Wednesday April 24, 2024

Uncertain future

By S Qaisar Shareef
September 01, 2021

The rapid collapse of the US-supported government in Kabul and take over by the Taliban has taken everyone by surprise.

The US was caught entirely flatfooted. Having just evacuated the last of its troops from the country, it was forced to send back thousands of soldiers to run the largest evacuation operation in recent memory. Even the Taliban themselves were not expecting to be in a position of governing the country so soon.

Tens of billions spent by the US government in training and establishing a professional military in Afghanistan seemed to have been for naught. President Ashraf Ghani himself took a convenient flight out of the country to the horror of the US leadership.

The debate about what exactly went wrong will go on for a long time. But for the moment countries in the region and powers in the West are trying to assess the threat the new developments in Afghanistan pose for them. The Taliban must be aware they cannot govern Afghanistan without the help of the West and financial support from multilateral institutions.

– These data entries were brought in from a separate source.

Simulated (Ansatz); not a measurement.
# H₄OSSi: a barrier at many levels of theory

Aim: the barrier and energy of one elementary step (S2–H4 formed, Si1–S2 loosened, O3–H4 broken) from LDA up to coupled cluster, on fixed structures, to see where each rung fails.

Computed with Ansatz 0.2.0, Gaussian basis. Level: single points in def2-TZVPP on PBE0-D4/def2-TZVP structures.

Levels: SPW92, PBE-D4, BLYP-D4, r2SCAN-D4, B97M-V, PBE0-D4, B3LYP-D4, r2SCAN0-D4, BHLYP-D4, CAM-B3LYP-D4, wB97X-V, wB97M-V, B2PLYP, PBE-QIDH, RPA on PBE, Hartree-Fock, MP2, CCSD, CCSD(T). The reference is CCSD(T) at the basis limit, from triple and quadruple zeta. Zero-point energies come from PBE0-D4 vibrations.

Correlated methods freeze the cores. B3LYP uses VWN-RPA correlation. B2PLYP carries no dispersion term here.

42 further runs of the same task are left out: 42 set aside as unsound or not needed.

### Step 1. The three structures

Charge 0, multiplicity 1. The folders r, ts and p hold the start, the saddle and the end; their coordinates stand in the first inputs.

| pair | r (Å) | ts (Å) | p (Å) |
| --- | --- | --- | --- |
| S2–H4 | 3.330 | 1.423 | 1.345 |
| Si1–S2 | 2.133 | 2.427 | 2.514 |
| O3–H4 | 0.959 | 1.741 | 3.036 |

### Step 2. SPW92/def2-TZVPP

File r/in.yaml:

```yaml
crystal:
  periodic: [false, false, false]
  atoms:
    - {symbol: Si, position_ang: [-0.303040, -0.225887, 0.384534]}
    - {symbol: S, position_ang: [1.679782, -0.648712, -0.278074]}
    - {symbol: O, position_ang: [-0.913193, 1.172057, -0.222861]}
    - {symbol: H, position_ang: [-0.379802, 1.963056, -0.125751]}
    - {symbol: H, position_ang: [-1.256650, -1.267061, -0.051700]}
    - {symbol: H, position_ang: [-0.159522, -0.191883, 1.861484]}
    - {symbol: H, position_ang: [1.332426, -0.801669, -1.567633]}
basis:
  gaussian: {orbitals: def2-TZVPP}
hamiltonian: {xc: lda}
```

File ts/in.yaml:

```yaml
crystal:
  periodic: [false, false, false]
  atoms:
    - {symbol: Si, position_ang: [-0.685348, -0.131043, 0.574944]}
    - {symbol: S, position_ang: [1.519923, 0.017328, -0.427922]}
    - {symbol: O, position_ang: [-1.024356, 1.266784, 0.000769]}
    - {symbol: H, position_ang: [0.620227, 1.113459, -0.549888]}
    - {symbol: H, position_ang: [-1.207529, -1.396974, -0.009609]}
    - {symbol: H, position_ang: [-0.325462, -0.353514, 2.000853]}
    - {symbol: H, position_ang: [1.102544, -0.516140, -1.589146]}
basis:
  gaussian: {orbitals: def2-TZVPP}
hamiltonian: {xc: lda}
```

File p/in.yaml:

The world is waiting to see exactly what kind of a regime the Taliban will represent. Should they choose to implement a rigid, extremist regime as they did in the 1990s, they will not receive recognition from the world community. During their last stint in power, only three countries ever recognized them – Pakistan, UAE and Saudi Arabia.

While many in Pakistan are celebrating the return of the Taliban, the current situation in Afghanistan represents a grave threat to Pakistan itself. Policymakers in Pakistan are pleased that the chance of having an India-backed government in Kabul has been averted. However, should Afghanistan descend into chaos, Pakistan is likely to bear the brunt of it with another surge in Afghan refugees. In addition, the return of the Taliban in Afghanistan is likely to encourage extremist elements within Pakistan.

At the same time, it is not clear if the Taliban will be able to control Afghanistan anytime soon. A vicious terrorist attack that took place on August 26 outside Kabul airport in the midst of a massive evacuation operation, killed almost 200 – mostly Afghan civilians but also 13 US military personnel. This was proof, if any was needed, that not only are extremist terrorists able to operate in Afghanistan, but also that the Taliban are not yet in control of the country. The Taliban have declared they would not allow their territory to be used for attacks against any other country. However, at least for now their ability to control actions emanating from within their borders is highly suspect.

The US has already launched several drone strikes against those they believe planned the August 26 attack. Unless the Taliban are able to bring order to the country soon, such drone attacks are likely to grow. The US has learned a bitter lesson during its 20-year engagement in Afghanistan; having spent about $2 trillion in a futile effort to set up a democracy in the country, things are in some ways back to where they were in 2001.

The events of the past couple of months may also impact domestic US politics in profound ways. In 2020, former president Trump negotiated and signed a deal with the Taliban excluding President Ghani's government from the negotiations. Trump even forced the Kabul government to release 5,000 Taliban prisoners. That was a death warrant for the Afghan government. Trump and his Republican supporters have conveniently forgotten the role they played in the collapse of the Afghan government.

President Biden firmly believed nation-building in Afghanistan was a lost cause and a fool’s errand. He refused to reverse the Trump policy of exiting the country, as he had done with other Trump-era actions. However, the poorly planned withdrawal by President Biden has drawn much criticism within the US and abroad. Biden can only hope his government will deliver large parts of his domestic agenda during the coming months so his party may go into the 2022 midterm elections with some success for which the US electorate will reward him.

Once again, Afghanistan is at risk of spinning out of control. The world and particularly Central and South Asia face a very uncertain future.

The writer is a freelance contributor based in Washington DC.